In Ontario cottage country, locals have been confronted with the registration of the trademark HALIBURTON, the name of the county in which they operate. The registration may threaten uses made by other businesses in the area. What can be done in a situation like this?

Before registration, a trademark can be challenged in opposition proceedings before the Trademarks Opposition Board. Once registered, and as long as the trademark is being used properly, it can only be expunged from the register in litigation proceedings before the Federal Court of Canada. A registration can be expunged if the trademark lacks distinctiveness, is confusing with other trademarks, or clearly describes the place of origin of the goods or services.

IP Type

Trademarks

Summary

Haliburton is a county in central Ontario, in the heart of cottage country. County leaders recently learned that a local resident had obtained a trademark registration for HALIBURTON in association with a range of souvenir items such as sunglasses, beach towels and key fobs. One can imagine that residents are concerned the owner of the registration could assert the mark against local Haliburton businesses that brand or describe their goods and services by location. The county now must find itself asking a question that has confronted many businesses: how can a trademark registration be expunged?

A trademark that has been registered for at least three years can be cancelled in proceedings before the Canadian Intellectual Property Office Trademarks Board, but only on the basis of non-use. Otherwise, once a trademark has been registered, only the Federal Court of Canada has jurisdiction to expunge a trademark registration. Members of parliament and other elected officials have no ability or influence to remove a trademark from the register.

An expungement proceeding is an offensive move against registered trademark owners, and often the only way to remove the threat of a registered trademark that could otherwise be asserted to prevent another party’s use or registration. A proceeding may start with a statement of claim (if additional relief under the Trademarks Act is sought) leading to an action, or an originating notice of motion, which can proceed by way of an application, without live witnesses, argued on a paper record. The trademark will be removed from the register if the challenger can prove the trademark’s entry on the register does not accurately express or define the existing rights of the person appearing to be the registered owner of the mark. The grounds may include lack of distinctiveness, confusion with a pre-existing trademark, and that the trademark is clearly descriptive of the place of origin of the goods or services in question. If the trademark owner sues first, the defendant can counterclaim on the same bases.

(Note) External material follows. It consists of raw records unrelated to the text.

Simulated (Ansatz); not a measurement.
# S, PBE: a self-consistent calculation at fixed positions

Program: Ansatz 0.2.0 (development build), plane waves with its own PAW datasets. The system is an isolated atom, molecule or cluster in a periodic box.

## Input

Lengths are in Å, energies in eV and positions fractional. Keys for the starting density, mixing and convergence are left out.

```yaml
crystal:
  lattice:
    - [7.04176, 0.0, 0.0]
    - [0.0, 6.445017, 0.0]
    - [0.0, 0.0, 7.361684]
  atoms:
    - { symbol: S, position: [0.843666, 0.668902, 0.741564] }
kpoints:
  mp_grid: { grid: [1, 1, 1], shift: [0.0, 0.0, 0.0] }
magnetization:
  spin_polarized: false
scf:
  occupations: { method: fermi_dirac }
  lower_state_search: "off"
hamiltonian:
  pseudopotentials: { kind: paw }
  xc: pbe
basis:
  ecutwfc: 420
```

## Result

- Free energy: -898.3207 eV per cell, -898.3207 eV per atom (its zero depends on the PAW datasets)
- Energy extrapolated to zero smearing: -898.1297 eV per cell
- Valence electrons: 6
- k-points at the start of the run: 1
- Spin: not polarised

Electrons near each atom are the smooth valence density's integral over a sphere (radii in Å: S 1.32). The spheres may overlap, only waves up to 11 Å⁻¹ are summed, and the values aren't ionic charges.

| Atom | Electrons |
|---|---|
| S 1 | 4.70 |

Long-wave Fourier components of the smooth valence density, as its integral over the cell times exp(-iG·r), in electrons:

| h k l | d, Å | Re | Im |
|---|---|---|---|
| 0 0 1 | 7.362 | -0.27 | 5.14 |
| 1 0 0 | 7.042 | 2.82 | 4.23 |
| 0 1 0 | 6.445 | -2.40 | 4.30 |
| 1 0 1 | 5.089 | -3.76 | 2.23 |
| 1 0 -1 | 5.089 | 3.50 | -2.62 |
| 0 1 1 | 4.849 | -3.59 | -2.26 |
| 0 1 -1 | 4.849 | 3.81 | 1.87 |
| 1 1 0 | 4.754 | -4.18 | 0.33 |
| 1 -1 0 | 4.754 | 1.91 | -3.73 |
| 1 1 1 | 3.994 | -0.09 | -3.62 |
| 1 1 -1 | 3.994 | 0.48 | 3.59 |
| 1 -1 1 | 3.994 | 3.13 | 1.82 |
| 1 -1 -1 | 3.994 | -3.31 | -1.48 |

The HALIBURTON registration brings to mind Lum v. Dr. Coby Cragg Inc., 2015 FCA 293. This was a dispute between two dental practices, both of which operated in an area of British Columbia commonly known as Ocean Park. One business registered OCEAN PARK as a trademark; the other challenged the registration. The Federal Court of Appeal expunged the OCEAN PARK registration on the basis that a service provider is not entitled to monopolize the name of a geographic location so as to prevent other local traders or service providers from using that word to actually describe where their own services are provided. Similarly, in MC Imports Inc. v. AFOD Ltd., 2016 FCA 60, the Federal Court of Appeal upheld a lower court decision that expunged a registration for LINGAYEN, a municipality in the Philippines known for its bagoong shrimp paste products, on the basis that it was clearly descriptive of the place of origin.